Andrew Jackson School, previously Federal Street School, is a public K-8 school located in the Passyunk Square neighborhood of Philadelphia, Pennsylvania. It is a part of the School District of Philadelphia.
The historic school building was designed by Irwin T. Catharine and built in 1924-1925. It is a three-story, brick and limestone in the Late Gothic Revival-style. It features a projecting center two-story bay, projecting building ends with decorative brick panels, compound arched entrance, and a brick parapet. The roof of the school includes a garden that is used by the local community.
The original Federal Street School was renamed the Jackson School in 1848. It had two property deeds, February 28, 1838 and January 1, 1842.

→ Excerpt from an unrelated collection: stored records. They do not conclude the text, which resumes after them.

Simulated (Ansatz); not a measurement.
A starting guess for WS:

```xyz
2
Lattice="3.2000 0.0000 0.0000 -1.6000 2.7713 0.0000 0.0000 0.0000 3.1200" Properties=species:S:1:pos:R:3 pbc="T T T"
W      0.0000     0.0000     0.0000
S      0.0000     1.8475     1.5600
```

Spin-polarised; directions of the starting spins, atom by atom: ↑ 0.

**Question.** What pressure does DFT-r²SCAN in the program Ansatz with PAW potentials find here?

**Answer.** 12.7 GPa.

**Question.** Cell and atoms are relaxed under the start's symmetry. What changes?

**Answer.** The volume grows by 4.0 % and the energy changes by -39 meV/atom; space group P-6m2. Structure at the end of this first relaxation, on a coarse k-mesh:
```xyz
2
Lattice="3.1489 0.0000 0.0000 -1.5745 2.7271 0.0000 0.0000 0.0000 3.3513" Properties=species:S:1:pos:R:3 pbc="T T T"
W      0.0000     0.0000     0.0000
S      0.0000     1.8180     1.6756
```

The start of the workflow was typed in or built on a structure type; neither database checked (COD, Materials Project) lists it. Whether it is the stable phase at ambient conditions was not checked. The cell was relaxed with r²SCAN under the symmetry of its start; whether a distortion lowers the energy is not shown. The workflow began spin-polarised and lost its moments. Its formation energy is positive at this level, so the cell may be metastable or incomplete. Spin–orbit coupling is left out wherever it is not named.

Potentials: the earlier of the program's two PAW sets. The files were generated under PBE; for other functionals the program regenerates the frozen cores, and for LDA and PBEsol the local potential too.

The current school building, designed by B. Fennimore and Irwin T. Catharine, opened in 1924. It uses a Late Gothic Revival style. It was added to the National Register of Historic Places in 1986, in the register as the "Federal Street School".
Kristen Graham of the Philadelphia Inquirer wrote that circa 2009 the school had a "tough reputation", a previously smaller student body, and constant interaction with the police; it improved after Lisa Ciaranca Kaplan became the principal.
In 2013 Albert Stumm of the Passyunk Post stated that by that year the school had "made great progress" due to actions from the principal, who was highly regarded by the parents; in addition, improvement came from the efforts of the Passyunk Square Civic education committee and other neighborhood activists.
In 2013 the school district passed a severe budget cut which would eliminate the nurse, security monitors, counselors, aides, and secretaries; as well as eliminating funding for the school's rock band and school supplies. Stumm stated that there was still the possibility that "an 11th-hour solution" could prohibit the layoffs.
Kaplan won the 2015 Escalante-Gradillas Prize for Best in Education. That year, real estate agents promoted residences within the Jackson attendance zone, using the school as a selling point.
Circa 2009 Jackson had 230 students. As of 2013 the school had 410 students, with almost all of them qualifying for free or reduced lunch, an indicator of poverty. As of that year, the students spoke 14 languages.
By 2015 the student body had increased to 530, 30% of whom spoke English as a second language, and 94% of whom lived below the poverty line. As of that year 33% of the students were Hispanic; many Mexicans had immigrated to the area where the school resides. As of 2016 there are 17 languages and 24 countries of origin represented in the student body. That year 85% of the students were other than non-Hispanic white.
The school's music program has a rock band, "Home," consisting of pupils. As of 2013, it was known in the local area. The 2013 funding crisis caused the district to eliminate the budget for the band. In 2015 the Wawa Foundation, the charity of Wawa Inc., donated $2,500 to the music program.
As of 2011 the school has a summer school program that admits children from the surrounding area. Graham stated that it had "robust" attendance.
Neighborhoods assigned to Jackson are also assigned to Furness High School.